Streaming Median Tracker
Company: Trexquant
Role: Software Engineer
Category: Coding & Algorithms
Difficulty: medium
Interview Round: Technical Screen
Quick Answer: This question evaluates a candidate's ability to design a data structure that maintains a running median over a stream of numbers, testing knowledge of heaps and balanced data partitioning. It is a classic coding and algorithms interview problem used to assess understanding of amortized time complexity and efficient online statistics tracking, requiring practical implementation rather than just conceptual discussion.
Constraints
- The first operation is always "MedianTracker"; every subsequent op is "add" or "median".
- Values passed to add are 32-bit signed integers; they may be negative and may repeat.
- add can be called up to 10^5 times, interleaved arbitrarily with median calls.
- median is never called before the first add.
- When the running count is even, return the exact average of the two middle elements (may be non-integer, e.g. 2.5).
Examples
Input: (["MedianTracker", "add", "median", "add", "median", "add", "median", "add", "median"], [[], [1], [], [3], [], [2], [], [10], []])
Expected Output: [1.0, 2.0, 2.0, 2.5]
Explanation: Running medians after each add: [1]->1.0, [1,3]->avg(1,3)=2.0, [1,2,3]->2.0, [1,2,3,10]->avg(2,3)=2.5. Matches the prompt example.
Input: (["MedianTracker", "add", "median"], [[], [5], []])
Expected Output: [5.0]
Explanation: Single element: the median is that element as a float.
Input: (["MedianTracker", "add", "add", "add", "median", "add", "median"], [[], [-1], [-1], [-1], [], [-5], []])
Expected Output: [-1.0, -1.0]
Explanation: All-duplicate negatives: [-1,-1,-1]->-1.0; after adding -5 -> [-5,-1,-1,-1], the two middle values are both -1 so the average is -1.0.
Input: (["MedianTracker", "add", "add", "median"], [[], [1], [2], []])
Expected Output: [1.5]
Explanation: Even count with a non-integer median: avg(1, 2) = 1.5.
Input: (["MedianTracker", "add", "add", "add", "add", "add", "median"], [[], [6], [10], [2], [6], [5], []])
Expected Output: [6.0]
Explanation: Sorted so far: [2,5,6,6,10]; odd count of 5, the single middle value is 6.0. Confirms unsorted insertion order and duplicates are handled.
Input: (["MedianTracker", "add", "median", "add", "median"], [[], [-10], [], [10], []])
Expected Output: [-10.0, 0.0]
Explanation: Negatives with a running median: [-10]->-10.0; after adding 10 -> [-10,10], avg(-10,10)=0.0.
Hints
- Keep the values split into two halves: a max-heap holding the smaller half and a min-heap holding the larger half. Maintain the invariant that the max-heap has the same size as the min-heap, or exactly one more element.

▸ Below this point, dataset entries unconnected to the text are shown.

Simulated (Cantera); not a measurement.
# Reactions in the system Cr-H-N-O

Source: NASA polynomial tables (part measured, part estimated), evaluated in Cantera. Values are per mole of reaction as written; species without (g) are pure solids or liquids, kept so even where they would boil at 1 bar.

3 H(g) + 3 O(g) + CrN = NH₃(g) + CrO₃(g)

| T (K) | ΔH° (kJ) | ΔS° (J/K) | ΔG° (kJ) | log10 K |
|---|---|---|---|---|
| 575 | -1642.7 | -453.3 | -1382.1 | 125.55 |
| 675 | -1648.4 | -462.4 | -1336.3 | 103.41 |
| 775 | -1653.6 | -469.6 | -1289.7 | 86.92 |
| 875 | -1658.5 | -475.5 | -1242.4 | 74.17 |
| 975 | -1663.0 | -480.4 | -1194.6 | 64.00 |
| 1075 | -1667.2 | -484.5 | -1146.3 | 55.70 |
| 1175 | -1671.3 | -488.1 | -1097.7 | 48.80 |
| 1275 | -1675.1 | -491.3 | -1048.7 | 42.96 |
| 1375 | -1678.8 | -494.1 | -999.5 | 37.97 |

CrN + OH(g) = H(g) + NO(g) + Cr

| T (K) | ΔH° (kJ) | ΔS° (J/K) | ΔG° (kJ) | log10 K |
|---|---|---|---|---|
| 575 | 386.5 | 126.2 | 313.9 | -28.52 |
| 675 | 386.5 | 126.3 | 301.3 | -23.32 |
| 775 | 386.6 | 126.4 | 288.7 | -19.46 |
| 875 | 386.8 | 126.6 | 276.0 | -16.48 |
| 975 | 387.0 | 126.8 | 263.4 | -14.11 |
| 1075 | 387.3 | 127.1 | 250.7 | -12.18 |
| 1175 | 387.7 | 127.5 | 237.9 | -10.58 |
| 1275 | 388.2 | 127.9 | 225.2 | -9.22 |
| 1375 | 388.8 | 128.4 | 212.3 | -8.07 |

- Python's heapq is a min-heap; simulate a max-heap by pushing negated values.
- On each add, push then rebalance so |len(small) - len(large)| <= 1. The median is the top of the larger heap when sizes differ, otherwise the average of the two tops.
- Return a float even when the median is a whole number (e.g. 1.0), and use true division so even counts can yield values like 2.5.